Renowned Chicago-based DJ, producer, electronic music artist and label exec Felix Da Housecat has a long-held reputation for producing and working on an eclectic mix of sounds and sub-genres within the larger umbrella of electronic music such as house music, electroclash, acid house, techno warrior, nu-skool electro-disco and others — and under a variety of aliases and personas including Mezcalateer, Thee Maddkatt Courtship, Aphrohead and Sharkimaxx.

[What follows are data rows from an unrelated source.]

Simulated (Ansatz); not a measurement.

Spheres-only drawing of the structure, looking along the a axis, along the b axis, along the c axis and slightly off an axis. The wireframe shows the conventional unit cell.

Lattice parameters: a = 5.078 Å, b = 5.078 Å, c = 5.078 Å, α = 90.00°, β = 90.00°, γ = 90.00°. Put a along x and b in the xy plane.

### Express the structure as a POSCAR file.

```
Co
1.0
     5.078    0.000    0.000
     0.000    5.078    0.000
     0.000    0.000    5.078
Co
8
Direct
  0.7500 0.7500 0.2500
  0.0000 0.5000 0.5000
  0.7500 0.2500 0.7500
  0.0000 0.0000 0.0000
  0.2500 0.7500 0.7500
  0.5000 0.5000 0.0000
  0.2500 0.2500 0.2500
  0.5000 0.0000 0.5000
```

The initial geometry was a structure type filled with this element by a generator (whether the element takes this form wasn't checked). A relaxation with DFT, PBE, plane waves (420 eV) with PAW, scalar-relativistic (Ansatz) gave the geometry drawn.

“Ready 2 Wear” off his 2005 full-length release, Devin Dazzle and the Neon Fever is a breezy, pop confection consisting of layers of shimmering arpeggio synths, a propulsive, heavy, bass line and anthemic hooks paired with plaintive, falsetto vocals. And sonically, the song clearly owes a debt to 80s synth pop — after playing the song several times, I was reminded of Tears for Fears “Head Over Heels,” Prince‘s “When Doves Cry,” and some more contemporary fare such as Paracosm-era Washed Out as the song possesses a subtle psychedelia.
San Francisco-based indie pop artist Mike Deni’s solo recording project Geographer has developed a reputation for crafting a thoughtful and deliberate sound that meshes blossoming synths with precise orchestral arrangements. And with the release of his critically praised, third, full-length effort, Ghost Modern through Roll Call Records earlier this year, Deni has expanded his profile towards greater national attention.
Interestingly, while taking some time off to write new material over the summer, Deni had recalled a cover/reworking of Arthur Rusell‘s “This Is How We Walk On The Moon,” and the cover was so inspiring to the San Francisco-based electronic music artist that he decided that he should work on an entire effort of covers — and the result was his forthcoming Endless Motion EP slated for a December 4 release through Roll Call Records. The EP will feature reworks of songs by New Order, Kate Bush, Paul Simon and Felix Da Housecat.
The EP’s first single is Deni’s cove/rework of Felix Da Housecat’s “Ready 2 Wear” retains the original’s shimmering arpeggio synths and propulsive bass-heavy feel while adding live drums which adds a subtle bit of heft to the song — without stripping the original’s dreamy plaintive feel. But an additional layer of what sounds like xylophone to the melody give the song an even dreamier sound, as though evoking a childhood lullaby from your youth.